Doug Bandow is a senior fellow at the Cato Institute. A former special assistant to President Reagan, he is the author of Foreign Follies: America’s New Global Empire (Xulon Press).
Nowhere Man
Why Ban Ki-moon is the world's most dangerous Korean.
BY JACOB HEILBRUNN

Ban Ki-moon, a general nonentity as secretary-general
For such a seemingly crucial position, the secretary-generalship of the United Nations has historically had a rather low bar for success. Kurt Waldheim? In his memoir, A Dangerous Place, Daniel Patrick Moynihan recounted that Waldheim functioned as "a post office, a somewhat antique but reasonably efficient public service run along Austro-Hungarian lines. As one sat down with him, he would be mentally sorting the mail while making small conversation." Boutros Boutros-Ghali? His arrogance and fecklessness as the Serbs laid waste to Bosnia prompted the Clinton administration to veto a second term. Kofi Annan? Brought low by his son Kojo's financial peculation in the Iraq oil-for-food scandal.
Even in this unimpressive company, though, Ban Ki-moon appears to have set the standard for failure. It's not that Ban has committed any particularly egregious mistakes in his 2½ years on the job. But at a time when global leadership is urgently needed, when climate change and international terrorism and the biggest financial crisis in 60 years might seem to require some—any!—response, the former South Korean foreign minister has instead been trotting the globe collecting honorary degrees, issuing utterly forgettable statements, and generally frittering away any influence he might command. He has become a kind of accidental tourist, a dilettante on the international stage.
Not for him bold speeches or attempts to mobilize public opinion behind what could be an organization that helps tackle nuclear proliferation or reconstruct Afghanistan. Not for him championing human rights, or even rallying in defense of beleaguered civilians. Visiting Malta in April for yet another honorary degree, he was evasive when asked about the island's penchant for sending illegal African immigrants packing off to Italy, saying, "I am not in a position to intervene." As tens of thousands of Tamil refugees lingered under fire on a narrow strip of beach in Sri Lanka, Ban and his advisors did little more than huddle in New York and wring their hands, only making a trip to the war zone after hostilities ended. Under his stewardship, the United Nations isn't merely an unhelpful place—it's a largely irrelevant one.
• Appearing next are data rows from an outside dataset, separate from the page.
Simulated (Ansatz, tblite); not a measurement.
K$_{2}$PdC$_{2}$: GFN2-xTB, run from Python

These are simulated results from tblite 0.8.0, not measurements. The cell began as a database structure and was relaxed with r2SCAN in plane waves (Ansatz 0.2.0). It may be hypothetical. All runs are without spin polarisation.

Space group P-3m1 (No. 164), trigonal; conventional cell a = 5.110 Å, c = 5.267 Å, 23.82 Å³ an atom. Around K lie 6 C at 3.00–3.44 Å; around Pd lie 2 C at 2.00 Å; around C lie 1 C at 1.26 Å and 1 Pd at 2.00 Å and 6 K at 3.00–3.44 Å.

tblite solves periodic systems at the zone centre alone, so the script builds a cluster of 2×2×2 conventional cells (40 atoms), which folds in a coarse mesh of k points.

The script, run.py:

Ban's flaws were obvious dating back to his decades toiling in the South Korean foreign ministry, where he earned a telling nickname, "The Bureaucrat." Luckily for Ban, if not for the rest of the world, The Bureaucrat was exactly what the Bush administration was looking for after years of tussling with the assertively anti-American Annan. When it became Asia's turn to nominate a secretary-general, Bush's secretary of state, Condoleezza Rice, made Ban's election her pet project. But Ban failed to charm outside observers. In his book The Best Intentions, James Traub recounts a speech at the Council on Foreign Relations during Ban's campaign to become secretary: "[B]etween his anodyne oratory, and his unsteady grasp of English, I found that I had been lulled to sleep."
As secretary-general, Ban's soporific effect has never left him. One U.N. watcher told me that Ban is like the proverbial tree falling in the forest with no one around to witness its crash—if you don't hear him, does he really exist? Aside from his role as a subsidiary of South Korea, Inc.—lining his office walls with Samsung televisions and hiring his South Korean buddies as senior advisors—his imprint has been negligible. Even Ban seems aware of what a nonentity he is: Last August, speaking to senior U.N. officials in Turin, he described his management style as elevating teamwork over intellectual attainment. But he went on to bemoan his difficulty overcoming bureaucratic inertia, ending with a gnomic admission of general defeat: "I tried to lead by example. Nobody followed."
At their best, U.N. secretaries-general can serve as a goad to the world's conscience and a genuine catalyst for change. Dag Hammarskjold, for example, sought to expand the United Nations' mandate by undertaking high-profile and frequently risky missions, from meeting with Chinese leaders under Mao to securing freedom for 15 American pilots captured during the Korean War to traveling several times to the Congo in hopes of averting warfare during decolonization. During the 1980s, the urbane Javier Pérez de Cuéllar earned high marks for conducting talks between Argentina and Britain after the Falklands War and for bringing about Namibian independence from South Africa.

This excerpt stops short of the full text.